The second case that the
plaintiff will likely reference is that of Milieudefensie
v. Shell. This case still has an appeal pending. The case concerned the
climate responsibilities of Dutch oil concern Shell. The judiciary decided that
Royal Dutch Shell (RDS) was responsible for the emission reductions of the
global shell activities. In this capacity it had to reduce its global emissions
by 45% by 2030 in comparison to 2019 levels. This was considered a
revolutionary case as it is one of the first where the judiciary recognized
climate duties against a legal person. The
legal foundation was article
6:162 of the Dutch Civil Code, this article is a form of tort law. The
court considered that the emission reduction plans of Shell were not concrete enough.
Shell thereby violated an unwritten duty of care. Prima facie the case against
ING therefore looks strong. There are, however, two obstacles to overcome.

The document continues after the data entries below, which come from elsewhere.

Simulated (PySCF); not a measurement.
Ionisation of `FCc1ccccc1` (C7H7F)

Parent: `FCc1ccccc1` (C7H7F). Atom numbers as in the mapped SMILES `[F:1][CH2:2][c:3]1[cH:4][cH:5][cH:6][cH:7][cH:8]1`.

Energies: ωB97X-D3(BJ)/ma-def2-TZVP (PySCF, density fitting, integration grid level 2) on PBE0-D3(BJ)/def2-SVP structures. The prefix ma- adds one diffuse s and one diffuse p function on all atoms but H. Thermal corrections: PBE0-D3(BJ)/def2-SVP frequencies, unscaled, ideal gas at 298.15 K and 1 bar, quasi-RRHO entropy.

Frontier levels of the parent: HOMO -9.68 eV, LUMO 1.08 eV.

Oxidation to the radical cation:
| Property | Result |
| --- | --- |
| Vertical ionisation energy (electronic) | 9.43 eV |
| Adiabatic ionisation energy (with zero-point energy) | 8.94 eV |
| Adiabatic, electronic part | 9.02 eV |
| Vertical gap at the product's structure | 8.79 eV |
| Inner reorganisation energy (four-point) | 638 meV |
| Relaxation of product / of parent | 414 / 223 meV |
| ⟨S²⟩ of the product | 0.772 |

The first minor challenge is
that of the impact of ING’s financial products on their clients. In the case
against Shell the court considered that the mother company RDS determined the
policy of the entire group (paraf. 4.4.4). It therefore had the influence to
change the companies’ policies and directions. Arguably a bank can have a similar
steering influence upon the direction of its clients. In particular the ING may
refuse loans intended to buy polluting machines. On the other hand banks can
approve loans for investment in greener operations. Loans can thereby have a
powerful impact upon the direction of a consumer. Operating credit on the other
hand will have a less likely impact on the course of a business. To demand that
all financing is discontinued to corporate clients who do not have a climate
plan provides a broad interpretation to the duty of care of the banking sector.
In particular, as the Dutch judge will have to weigh the right to a clean
environment against the right to operate a business.
The second difficulty is that
unlike RDS, ING’s emissions (in)directly result from a varied investment
portfolio. As stated by the response
of ING measuring merely the emissions can lead to a negative climate
result. An increased investment in heat pumps, increases the emission portfolio
of ING but can decrease global emissions. The emissions in the Shell case were
the direct result of the company’s own activities. Redirecting its efforts from
fossil fuels to sustainable energy will have a positive impact upon the fight
against climate change. In length of this argument Ferrari
and Landi argue with regard to central banks that investments should be
made not by simply investing in the lowest emitters. Instead of this so-called “best-in-universe”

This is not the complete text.